Monday, February 13, 2012

Brands and Pinterest

Pinterest is now officially The Next Big Thing.  I'm getting about 5 follows a day, and about 10 re-pins.  (follow me here, if you want; this is probably my best board)

It's been fun watching it develop since I first wrote about it in December 2010.  Now it has over 10m registered users, and still has a very strong female bias.  It's a bit strange that something that really doesn't work for mobile - in terms of the pinning at least - should be the new, new thing, but it works very well on the desktop.

Brands are starting to use it - before Christmas I wrote about how Lands' End were using it for a competition, and now publishers are also getting in on the action.
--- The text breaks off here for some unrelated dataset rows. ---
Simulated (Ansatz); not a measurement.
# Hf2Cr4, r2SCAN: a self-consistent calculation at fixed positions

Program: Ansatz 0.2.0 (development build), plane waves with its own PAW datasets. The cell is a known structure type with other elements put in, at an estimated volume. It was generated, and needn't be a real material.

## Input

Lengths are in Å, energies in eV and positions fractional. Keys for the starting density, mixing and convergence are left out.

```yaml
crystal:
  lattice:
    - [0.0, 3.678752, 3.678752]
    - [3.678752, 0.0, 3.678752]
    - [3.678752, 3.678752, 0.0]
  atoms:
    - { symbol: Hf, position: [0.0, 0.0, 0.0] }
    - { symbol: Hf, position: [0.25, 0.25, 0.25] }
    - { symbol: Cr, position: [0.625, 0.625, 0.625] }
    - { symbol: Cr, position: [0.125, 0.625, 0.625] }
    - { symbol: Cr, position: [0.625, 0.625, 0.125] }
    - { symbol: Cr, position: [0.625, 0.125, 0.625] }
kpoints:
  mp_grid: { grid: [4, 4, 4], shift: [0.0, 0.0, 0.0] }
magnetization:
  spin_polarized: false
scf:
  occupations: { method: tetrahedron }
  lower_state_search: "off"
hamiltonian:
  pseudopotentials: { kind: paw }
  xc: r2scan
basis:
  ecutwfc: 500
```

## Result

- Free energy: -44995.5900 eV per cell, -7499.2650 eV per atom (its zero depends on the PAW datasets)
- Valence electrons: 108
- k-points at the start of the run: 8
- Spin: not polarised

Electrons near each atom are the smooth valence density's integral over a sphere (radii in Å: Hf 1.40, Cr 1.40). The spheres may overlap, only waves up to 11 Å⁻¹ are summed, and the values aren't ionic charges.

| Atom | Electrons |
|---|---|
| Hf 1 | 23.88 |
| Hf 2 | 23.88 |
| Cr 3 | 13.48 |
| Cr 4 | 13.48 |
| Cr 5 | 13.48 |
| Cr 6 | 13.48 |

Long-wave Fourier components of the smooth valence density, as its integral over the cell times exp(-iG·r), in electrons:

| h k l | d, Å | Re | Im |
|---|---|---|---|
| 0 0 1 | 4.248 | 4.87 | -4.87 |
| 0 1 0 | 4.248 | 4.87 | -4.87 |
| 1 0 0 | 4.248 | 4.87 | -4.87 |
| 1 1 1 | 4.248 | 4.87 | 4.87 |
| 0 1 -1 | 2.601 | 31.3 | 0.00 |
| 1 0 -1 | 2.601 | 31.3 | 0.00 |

From my experience most people use it as a bookmarking, scrap book service (see below), but brands are using it as a sharing service.  Since people are there looking for visual inspiration, supply them with yours, in an easy to use way.  It's easier to re-pin than pin (slightly), so brands are putting their own content up on Pinterest for people to find easily, rather than search for on their brand pages.

For example here's the Wall Street Journal's collection of Fashion Week pictures



& here's Newsweek's collection of Fashion Week photos


Props too for this collection from Newsweek:  Rick Santorum's Sweater Vests  This shows another part of Pinterest - use it to establish your credentials and taste.  It's good to know that Newsweek have spotted this about Rick Santorum!



Other examples:

Burberry

The US Army - includes boards like Chow, Homecoming and Humanitarian Relief

London restaurant chain Canteen

Etsy

Time Magazine - includes photography & classic covers

Travel Channel

Gap - Includes current collections, and 'Denim Icons'

Unicef

British brewer Saint

The publisher Quadrille Books

Universal Pictures - including individual boards for films like Do The Right Thing

A very good use by a pet adoption agency

Cath Kidston

With thanks to this 'Ultimate Guide' presentation by Michael Litman

What I think is really clever about Pinterest is that it works really well as a scrap book, and that's something that the internet desperately needed.  Yes, you've got Delicious, and Pinboard, but they are primarily for geeks (myself included).  Pinterest is aiming at the mass market, and seems to be succeeding.  But it's a complementary service. It's not going to kill anything else off, it's letting people save what they see online.  How did it take so long for this idea to take off?